'Leprechaun economics' - Experts aren't impressed with Ireland's GDP figures
The country’s headline economic growth last year was roughly five times that of the next-best euro state.
IRELAND’S GDP GREW by a massive 26% in 2015, it was announced yesterday. That beat the second-best growth in the eurozone, from little Luxembourg, by an absurd 21 percentage points.
The figure was also massively up on Central Statistics Office (CSO) forecasts of around 7.8%.
However the final 2015 figures have already been widely dismissed as a meaningful gauge of Ireland’s economic strength as they are skewed due to a series of once-only accounting occurrences.
As previously highlighted by Fora, it is likely that many multinational companies are moving their intellectual properties to Ireland, resulting in a huge spike in Irish earnings.
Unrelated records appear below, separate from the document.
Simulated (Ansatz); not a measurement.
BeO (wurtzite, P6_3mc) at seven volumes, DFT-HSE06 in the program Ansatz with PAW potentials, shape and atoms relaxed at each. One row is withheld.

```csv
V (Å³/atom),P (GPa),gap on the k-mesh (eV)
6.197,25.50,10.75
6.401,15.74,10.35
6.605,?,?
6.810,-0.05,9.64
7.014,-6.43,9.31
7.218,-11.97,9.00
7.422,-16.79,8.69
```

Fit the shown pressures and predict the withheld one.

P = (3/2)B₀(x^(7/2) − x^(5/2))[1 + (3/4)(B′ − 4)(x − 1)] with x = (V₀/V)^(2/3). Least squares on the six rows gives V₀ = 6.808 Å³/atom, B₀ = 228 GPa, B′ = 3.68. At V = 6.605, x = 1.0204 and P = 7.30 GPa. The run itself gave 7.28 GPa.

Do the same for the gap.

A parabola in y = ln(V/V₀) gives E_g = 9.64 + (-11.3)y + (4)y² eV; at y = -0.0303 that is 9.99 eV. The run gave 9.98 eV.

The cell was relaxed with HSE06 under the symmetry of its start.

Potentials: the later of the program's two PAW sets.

Added to this, tax “inversions” are also a likely contributor. This is where businesses move their official headquarters to Ireland but keep the bulk of their actual operations abroad. However under these arrangements they would still be classified as an ‘Irish’ company in the figures.
Leprechauns
International observers were less than impressed with the figures, with Nobel laureate economist Paul Krugman branding the official stats ‘Leprechaun economics’.
Vincent Boland in the Financial Times said the figures were a “work of Irish fiction” and would “reinforce Irish cynicism about its much-touted recovery”.
Jack Allen from Capital Economics consultancy told AFP that despite the “distortions”, the economy had improved.
“Looking through the massive distortions in the Irish GDP data, today’s Q1 release suggests that the economy has continued to perform well”.
Sinn Féin’s David Cullinane added that the figures showed there was “no consistency, coherency or credibility to the national account figures that are supposed to serve as the bedrock for future fiscal planning and expenditure”.
David McNamara from Davy Research said in a note that the problem lies with the standard for accounting national finances. He said the measures are not suitable for a small, open economy like Ireland.
“Clearly, the standard European national accounting methodology is not fit for purpose as an indicator of economic growth in an economy like Ireland at present.”
The Wall Street Journal said the figures “shouldn’t be taken at face value”.
Economist Jim Power told the Financial Review “we would be laughing if these numbers came out of China”.
Meanwhile, Bloomberg’s Leonid Bershidsky said the figures were “a cautionary tale for economists who like to discuss economic growth as a measure of policy makers’ success”.